The Eastwood urge to explode is on its way to becoming legend in Hollywood. “Clint,” observes Charles Gray, the new scout on the show, “has a short fuse.” It serves several useful purposes for him. For one thing, it has helped preserve what otherwise might be a highly inflammable relationship with his co-star, Eric Fleming. Fleming, a man with a reputation as a loner, is a rather complex piece of machinery himself. On the first day of shooting in Arizona in 1958, the two men collided head-on in the noisy clash of strong personalities. When the noise became intolerable, they retired behind the wagons and had at it. Asked about it four years later, Eastwood smiles and replies, “It was that Arizona heat.” But he denies what some others say, that they actually came to blows.
Whether they did or not seems almost beside the point. The two men became friends and there has been very little trouble since. Yet there are times when physical combat seems prerequisite to friendship with Clint Eastwood, all 6-feet-4 of him. One of his closest friends, for example, is his stand-in and sometime stuntman, Bill Thompkins, who accompanied him to Hollywood in 1952. Thompkins, a rugged customer himself, recalls that when they first met 10 years ago they fought. “Clint backs off from nobody,” he says. “I can’t remember what we fought about. Only that it was the longest fight I ever had. We were rolling around in the dirt when I said, ‘Geez, Clint, let’s cool it.’ He said, ‘Yeah, let’s.’ I was black and blue for weeks.”

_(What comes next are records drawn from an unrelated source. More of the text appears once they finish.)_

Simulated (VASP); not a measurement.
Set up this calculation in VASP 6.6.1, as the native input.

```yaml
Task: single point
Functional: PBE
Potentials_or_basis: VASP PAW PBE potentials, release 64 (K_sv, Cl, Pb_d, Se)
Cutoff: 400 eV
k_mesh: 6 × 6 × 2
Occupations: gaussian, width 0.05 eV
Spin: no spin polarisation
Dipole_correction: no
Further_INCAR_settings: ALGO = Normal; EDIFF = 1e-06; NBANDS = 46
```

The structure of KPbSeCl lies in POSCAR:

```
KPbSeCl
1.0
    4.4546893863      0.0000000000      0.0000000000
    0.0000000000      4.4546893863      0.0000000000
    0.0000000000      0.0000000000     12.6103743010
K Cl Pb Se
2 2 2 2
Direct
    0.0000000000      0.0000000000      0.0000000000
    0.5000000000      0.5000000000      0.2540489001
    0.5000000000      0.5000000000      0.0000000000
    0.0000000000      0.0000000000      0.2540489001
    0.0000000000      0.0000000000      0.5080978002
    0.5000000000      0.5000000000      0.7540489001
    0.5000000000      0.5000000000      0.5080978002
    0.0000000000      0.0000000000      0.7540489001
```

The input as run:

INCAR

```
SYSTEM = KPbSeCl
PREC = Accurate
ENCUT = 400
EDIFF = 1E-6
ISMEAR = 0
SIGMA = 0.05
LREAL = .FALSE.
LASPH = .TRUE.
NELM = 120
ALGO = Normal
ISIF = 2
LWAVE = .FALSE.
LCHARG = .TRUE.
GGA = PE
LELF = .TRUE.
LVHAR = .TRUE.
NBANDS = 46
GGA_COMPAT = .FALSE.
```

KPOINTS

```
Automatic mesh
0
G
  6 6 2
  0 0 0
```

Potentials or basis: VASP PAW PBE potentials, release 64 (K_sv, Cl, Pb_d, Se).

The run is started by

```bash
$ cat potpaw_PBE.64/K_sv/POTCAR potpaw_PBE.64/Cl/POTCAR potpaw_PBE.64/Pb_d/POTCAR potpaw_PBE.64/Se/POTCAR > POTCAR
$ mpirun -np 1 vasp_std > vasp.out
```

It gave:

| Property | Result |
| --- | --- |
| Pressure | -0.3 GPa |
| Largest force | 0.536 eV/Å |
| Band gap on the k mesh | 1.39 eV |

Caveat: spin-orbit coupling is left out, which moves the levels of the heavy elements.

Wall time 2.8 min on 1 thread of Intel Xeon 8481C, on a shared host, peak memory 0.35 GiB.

Like any yeasty young top gun, Eastwood is frequently the target for off-the-hip insults fired by lesser guns. Last Memorial Day Eastwood was sitting with his friend Thompkins in an Indianapolis night club when a strange girl, in an apparent bid for attention, calmly walked up and poured a drink on Eastwood’s head.
“Well,” says Thompkins, “Clint turned several shades of purple. He pursued her out of the club, picking up drinks from tables and flinging them at her as he went. She just made it to the car.”
Lest this mayhem seem merely senseless, it must be said that Clint to a large degree keeps it under close rein. Also it is just one side of the coin. There is the urge to be a good actor and a gentleman. There is even a great gentleness.
He says: “There is a lot of the wayward bum in me. I’m the kind who heads for the worst place in town. Yet part of me wants to climb out of this cowboy suit and into a tuxedo.
“Sometimes I yearn to just do something where I don’t have to think. I don’t have many material needs. I only have this hunger.”
The hunger began in childhood in Oakland, Cal. Eastwood’s father, Clinton Sr., was a quiet, soft-spoken man who was also one of the finest athletes Piedmont High School ever turned out. But in Clint’s youth his father “had to scrounge around for a buck” in a wartime shipyard. Later he became a successful container-corporation executive. One of Clint’s earliest hungers was “to be someone,” perhaps a star athlete like his father. But, he says, he had to fight “shyness, an introverted nature and a reputation for nonconformity.”
At 17 he began to wander. He was a lumberjack in the Northwest for a while, a lifeguard and just plain bum. He did a stint at Fort Ord, Cal., where he was the swimming instructor. In 1952 he wandered down to Los Angeles, mainly because Maggie Johnson, a coed, now a bathing-suit model, whom he was to marry, lived there. First thing he knew he was out of Los Angeles City College and, on the urging of a friend with “connections,” into Universal-International studios.
“I had never even been in a Sunday school pageant,” Clint explains. “But I wanted to see a studio. It never occurred to me I could be an actor — you had to be an extrovert, or the suave type with all the answers. Later I began to see that it is good to hold on to what you are. If you involve yourself in a performance, it doesn’t matter what you are, extrovert or not.”
For four frustrating years virtually nothing happened. He did bits, including one in a monster picture.
Charles Marquis Warren, Rawhide’s creator, rescued him by casting him as Rowdy Yates, the easygoing, slightly naive trail hand in Rawhide. “Because,” says Warren, “that’s what he appeared to be.” When the show, after a slow start, became successful, he developed what can only be described as a compelling sense of the rightness of his position in regard to it.
Says one close to Rawhide since the outset: “They [Eastwood and Fleming] tended more and more to take over the show.” Says a friend from the old days, Fritz Manes: “Clint has a philosophy about this. He feels he and Eric are the intrinsic force behind Rawhide, not an outsider.”
A fight to the finish
So goes the familiar battle for identity — except Eastwood’s is clearly a fight to the finish, and it is a good bet that nothing will stand in his way.
Otherwise, almost everything seems in some strange way expendable. This might almost be said to include his family. Clint’s long-time press agent — a woman — explains: “His wife, Maggie, is crazy about him. And he about her. But Clint is the kind who does what he wants to do when he wants to do it. She does the adjusting.” The modest house — which Clint tends to view even now as an alarming responsibility — is bereft of all the usual untidy impedimenta of everyday living — stripped to bare essentials as one would strip a race car.
“I like women,” Eastwood says. “Always have. Maggie? She’s got a few marbles. Kids? We keep putting them off. I don’t feel I have a duty and — well, I am not so egotistical as to think I have to have something in my image.”